Django haystack EdgeNgramField given different results than elasticsearch

Question

I'm currently running haystack with an elasticsearch backend, and now I'm building an autocomplete for cities names. The problem is that SearchQuerySet is giving me different results, which from my perspective are wrong, than the same query executed directly in elasticsearch, which are for me the expected results.

I'm using: Django 1.5.4, django-haystack 2.1.0, pyelasticsearch 0.6.1, elasticsearch 0.90.3

Using the following example data:

Midfield
Midland City
Midway
Minor
Minturn
Miami Beach

Using either

SearchQuerySet().models(Geoname).filter(name_auto='mid')
or
SearchQuerySet().models(Geoname).autocomplete(name_auto='mid')

The result returns always all the 6 names, including Min* and Mia*...however, querying elasticsearch directly returns the right data:

"query": {
    "filtered" : {
        "query" : {
            "match_all": {}
        },
        "filter" : {
             "term": {"name_auto": "mid"}
        }
    }
}

{
   "took": 1,
   "timed_out": false,
   "_shards": {
      "total": 5,
      "successful": 5,
      "failed": 0
   },
   "hits": {
      "total": 3,
      "max_score": 1,
      "hits": [
         {
            "_index": "haystack",
            "_type": "modelresult",
            "_id": "csi.geoname.4075977",
            "_score": 1,
            "_source": {
               "name_auto": "Midfield",
            }
         },
         {
            "_index": "haystack",
            "_type": "modelresult",
            "_id": "csi.geoname.4075984",
            "_score": 1,
            "_source": {
               "name_auto": "Midland City",
            }
         },
         {
            "_index": "haystack",
            "_type": "modelresult",
            "_id": "csi.geoname.4075989",
            "_score": 1,
            "_source": {
               "name_auto": "Midway",
            }
         }
      ]
   }
}

The behavior is the same with different examples. My guess is that trough haystack the string it's being split and analyzed by all possible "min_gram" groups of characters and that's why it returns wrong results.

I'm not sure if I am doing or understanding something wrong, and if is this how haystack is supposed to work, but I need that haystack results match the elasticsearch results.
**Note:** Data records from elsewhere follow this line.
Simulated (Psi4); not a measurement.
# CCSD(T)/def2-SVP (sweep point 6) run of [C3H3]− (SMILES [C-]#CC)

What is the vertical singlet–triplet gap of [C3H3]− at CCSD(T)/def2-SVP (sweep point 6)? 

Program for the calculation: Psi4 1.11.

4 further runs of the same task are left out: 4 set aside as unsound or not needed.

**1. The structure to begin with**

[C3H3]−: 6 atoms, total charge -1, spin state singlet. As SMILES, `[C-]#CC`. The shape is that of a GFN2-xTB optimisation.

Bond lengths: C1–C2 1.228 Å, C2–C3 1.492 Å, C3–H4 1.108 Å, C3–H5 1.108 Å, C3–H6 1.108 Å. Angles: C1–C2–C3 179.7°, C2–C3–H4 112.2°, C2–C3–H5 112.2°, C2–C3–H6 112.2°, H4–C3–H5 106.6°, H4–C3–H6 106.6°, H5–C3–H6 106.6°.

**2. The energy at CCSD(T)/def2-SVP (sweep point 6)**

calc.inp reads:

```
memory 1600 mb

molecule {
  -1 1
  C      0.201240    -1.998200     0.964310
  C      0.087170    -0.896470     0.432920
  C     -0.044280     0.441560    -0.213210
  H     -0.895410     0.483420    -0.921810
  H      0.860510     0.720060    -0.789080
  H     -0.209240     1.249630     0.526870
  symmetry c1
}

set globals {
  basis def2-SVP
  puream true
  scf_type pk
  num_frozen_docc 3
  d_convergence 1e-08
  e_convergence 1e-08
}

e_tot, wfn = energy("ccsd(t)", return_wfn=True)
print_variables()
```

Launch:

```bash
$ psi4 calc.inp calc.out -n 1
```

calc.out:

So, How can I fix the issue or make it works ?

My summarized objects look as follow:

Model:

class Geoname(models.Model):
    id = models.IntegerField(primary_key=True)
    name = models.CharField(max_length=255)

Index:

class GeonameIndex(indexes.SearchIndex, indexes.Indexable):
    text = indexes.CharField(document=True, use_template=True)
    name_auto = indexes.EdgeNgramField(model_attr='name')

    def get_model(self):
        return Geoname

Mapping:

modelresult: {
    _boost: {
        name: "boost",
        null_value: 1
    },
    properties: {
        django_ct: {
            type: "string"
        },
        django_id: {
            type: "string"
        },
        name_auto: {
            type: "string",
            store: true,
            term_vector: "with_positions_offsets",
            analyzer: "edgengram_analyzer"
        }
    }
}

Thank you.

tufla · Accepted Answer

After a deep look into the code I found that the search generated by haystack was:

{
  "query":{
     "filtered":{
        "filter":{
           "fquery":{
              "query":{
                 "query_string":{
                    "query": "django_ct:(csi.geoname)"
                 }
              },
              "_cache":false
           }
        },
        "query":{
           "query_string":{
              "query": "name_auto:(mid)",
              "default_operator":"or",
              "default_field":"text",
              "auto_generate_phrase_queries":true,
              "analyze_wildcard":true
           }
        }
     }
  },
  "from":0,
  "size":6
}

Running this query in elasticsearch was given me as result the same 6 objects that haystack was showing...but If I added to the "query_string"

"analyzer": "standard"

it worked as desired. So the idea was to be able to setup a different search analyzer for the field.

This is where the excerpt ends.